I have two streams of data coming into a HEC. one has call direction (i.e. inbound) and the other has call disposition (i.e. allowed).
at first i was joining these streams (join), but found a great thread in the community suggesting using stats and so with some cleanup, i have something like this:
index="my_hec_data" resource="somedata*" | stats values(*) as * by id
which works great, and may not even be related to my actual question, but next I want to count by day, cool, so just timechart it, but i suppose my real question is
Is that the most efficient way to count calls by day? or should i do some higher level aggregation somehow?
i don't even know if that makes sense, but if there are 2M calls a day and I go back 30d, is "counting 60M rows" the best way to display 'events per day?'
To answer the question about 'most efficient', then unless you use something like summary searches or accelerated data models, then timechart/stats+bin are the most efficient ways.
However, if you find you want to be able to look back over 30 days regularly, then the sensible way to do this is to have a search that runs daily, e.g. a little after midnight, that does the counting and saves the results, either to a summary index or to a lookup.
Writing to a summary index is simple and the data can go back as long as you want to hold the data for. Using a lookup needs a little 'management' if you want to limit what data you retain.
In both cases though you can then simply search the summary index or lookup for your data (and then add in today's data to get current day figures)
If you do use summary indexing, then make your summaries as frequently as you need for any granularity you need for any drilldown purposes.
Automatic summary indexing can be enabled on a scheduled saved search, just by selecting the Edit Summary Indexing option in the edit dropdown.
However, you can also do this manually, with the collect statement
where you just do
search to collect your info you want to save | collect index=my_summary_index
and this will collect the data you have at the point in the SPL pipeline to that summary index.

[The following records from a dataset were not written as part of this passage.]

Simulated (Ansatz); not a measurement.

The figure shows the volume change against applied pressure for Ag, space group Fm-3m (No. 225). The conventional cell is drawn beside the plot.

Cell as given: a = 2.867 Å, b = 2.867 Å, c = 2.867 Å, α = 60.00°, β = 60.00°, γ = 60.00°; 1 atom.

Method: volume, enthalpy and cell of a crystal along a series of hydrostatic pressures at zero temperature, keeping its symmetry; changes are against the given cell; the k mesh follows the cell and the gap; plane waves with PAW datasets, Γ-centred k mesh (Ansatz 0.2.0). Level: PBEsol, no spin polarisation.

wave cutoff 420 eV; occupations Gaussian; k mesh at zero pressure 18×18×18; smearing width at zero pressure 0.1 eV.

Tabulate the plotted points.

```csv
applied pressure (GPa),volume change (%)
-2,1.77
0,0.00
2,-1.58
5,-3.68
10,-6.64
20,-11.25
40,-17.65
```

Note: Do not believe all you read in that doc page about _time handling!
_time is dependent on several things. If you have only a _raw field then _time will be taken from the standard parsing of _raw.
If you don't have _raw, then if you have a _time field, it is ignored completely. If you run the search as a scheduled saved search, it will be the time the search runs, but if you run the search manually, it will be different.
So, experiment with _time, but be aware that it is not consistent and not as the doc states.
I ended up trying Log Events and created my raw message using
and it wrote to the index.
so, ya, this is great. can create a set of X reports that run nightly to add data to this index.
ETL the Splunk way.
appreciate the time and education!
ty! in reading the bucket (bin) doc, it appears to be something chart/timechart, use, so do you feel this is 'faster' than just using something like
| timechart usenull=f span=1h count by id
my preliminary test is they are very close in run time (the bin one is a little faster), but trying to learn!
thank you, again!
Isn’t about speed exactly. Timechart is about charting. So by defaults limits values. https://docs.splunk.com/Documentation/Splunk/9.0.1/SearchReference/Timechart
you can force change the limit. But stats doesn’t have that behavior.
your question asked only about counting. Stats will count and not introduce unexpected behaviors for a different purpose.